Banking in the Age of Innovation. Uh-Oh…
by Jack Milligan
I believe there is a strand of conventional thinking (I hesitate to call it wisdom) that considers banking to be a highly regulated industry offering little opportunity to innovate. I would agree that JPMorgan Chase & Co. would be restricted from, say, buying Google because of prohibitions built into the Bank Holding Co. Act of 1956 that forbid banks from engaging in non-banking activities. (Of course, with a market capitalization of approximately $362 billion, Google would be more likely to acquire JPMorgan, whose market cap is a mere $243 billion.) The definition of what constitutes a “non-banking activity” has been stretched down through the years by subsequent federal legislation (banks are permitted to own securities firms and insurance companies, for example), but clearly a community bank would not be permitted to acquire a local car dealership because it wanted the inside track on offering auto loans to the dealership’s customers.
Building a Culture of Innovation
But there are still plenty of opportunities to experiment within banking’s permissible range of activities. Earlier this month my colleague at Bank Director magazine, managing editor Naomi Snyder, wrote about Wells Fargo & Co.’s Startup Accelerator program in which the big San Francisco-based bank makes investments of up to $500,000 in early stage technology companies that are developing ideas Wells Fargo might eventually want to incorporate into one of its own businesses. In addition to the funding, companies that have been accepted into the program are mentored by one of Wells Fargo’s many business units for six months. In effect, the business unit is a product development guinea pig. Wells also takes a small investment stake in the companies, although Bank Holding Company Act restrictions limit these to less than 5%.
In September of last year, I wrote about a program at Bank of New York Mellon Corp. where the bank also tries to encourage innovation, but in this case among its own workforce. In 2009, the company established a pilot program to review ideas submitted by its 10,000 employees. That first year the bank received over 1,000 ideas that generated about $165 million in pretax profit. The program has grown even larger since then – it now includes several elimination rounds with the finalists traveling to the company’s New York headquarters to make a five-minute pitch to a panel of judges. The winners receive both a cash award and the opportunity to leave their current jobs and join a company-run incubator where they get the chance to develop their idea to operational readiness. Since 2009, the program has generated over 13,000 innovation ideas.

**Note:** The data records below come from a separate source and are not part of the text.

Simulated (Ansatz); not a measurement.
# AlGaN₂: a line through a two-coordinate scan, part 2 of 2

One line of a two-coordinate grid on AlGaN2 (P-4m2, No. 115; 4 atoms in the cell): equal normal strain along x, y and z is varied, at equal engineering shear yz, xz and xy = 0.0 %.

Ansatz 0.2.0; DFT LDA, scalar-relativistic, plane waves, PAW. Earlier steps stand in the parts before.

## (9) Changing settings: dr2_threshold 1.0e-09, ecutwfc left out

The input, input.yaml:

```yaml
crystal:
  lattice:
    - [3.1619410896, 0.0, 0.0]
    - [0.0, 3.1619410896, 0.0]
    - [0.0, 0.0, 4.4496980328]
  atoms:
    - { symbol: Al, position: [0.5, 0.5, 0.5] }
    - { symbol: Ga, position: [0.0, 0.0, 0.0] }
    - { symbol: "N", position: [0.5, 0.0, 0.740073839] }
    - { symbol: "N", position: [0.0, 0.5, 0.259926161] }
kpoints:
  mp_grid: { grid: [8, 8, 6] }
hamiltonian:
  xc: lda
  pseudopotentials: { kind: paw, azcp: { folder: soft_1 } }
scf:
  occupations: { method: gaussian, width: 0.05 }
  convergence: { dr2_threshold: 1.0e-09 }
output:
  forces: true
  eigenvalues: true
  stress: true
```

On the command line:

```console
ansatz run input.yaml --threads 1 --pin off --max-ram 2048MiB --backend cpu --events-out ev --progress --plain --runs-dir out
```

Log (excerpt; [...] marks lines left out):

Of course, Wells Fargo and Bank of New York Mellon are large organizations with enough resources to spend freely on this kind of activity. Or at least, that’s probably the excuse that many smaller institutions would use to explain why they don’t have the time or money to innovate. Except that they do, on an appropriate scale. I’ll point to one area that is exploding with innovation right now – mobile banking. The cellular phone could very well end up having an even greater impact on banking than the Internet did a couple of decades ago. In January 2014, the usage of all mobile devices exceeded personal computer usage over the Internet for the first time. Many financial technology companies are using smart phone apps to crowd into the payments space and peel off market share from traditional banks that have been slow to embrace the mobile revolution.
Can you guess which U.S. bank was the first to offer mobile phone picture bill pay? The answer is First Financial Bankshares Inc. in Abilene, Texas. With $5.8 billion in assets, First Financial is not exactly a small community bank – but it’s not $1.7 trillion asset Wells Fargo, either. At Bank Director’s recent Bank Board Growth & Innovation Conference in New Orleans, Dave DeFazio, a partner at the consulting firm StrategyCorps, gave a fascinating presentation on how banks can increase customer usage and build loyalty by including a wide range of popular consumer apps in their basic mobile banking offering. This struck me as a no-brainer because it doesn’t cost much and puts the bank at the front edge of the most important development in retail and small business banking over the last 20 years.
I wrote in my last blog – “Beware the Fintech Raptors” – about the emerging financial technology companies (hence the term fintech) that are beginning to challenge traditional banks in many of their core lending and payments markets. Innovation is to these companies what flight is to a raptor: It’s what they were born to do. Traditional banks need to pay attention to what these new fintech companies are up to and find ways of competing with them in the innovation arms race. There is still value in a bank charter, but that value could decline over time if traditional banks allow themselves to become the equivalent of an Internet dial-up service in this new Age of Innovation.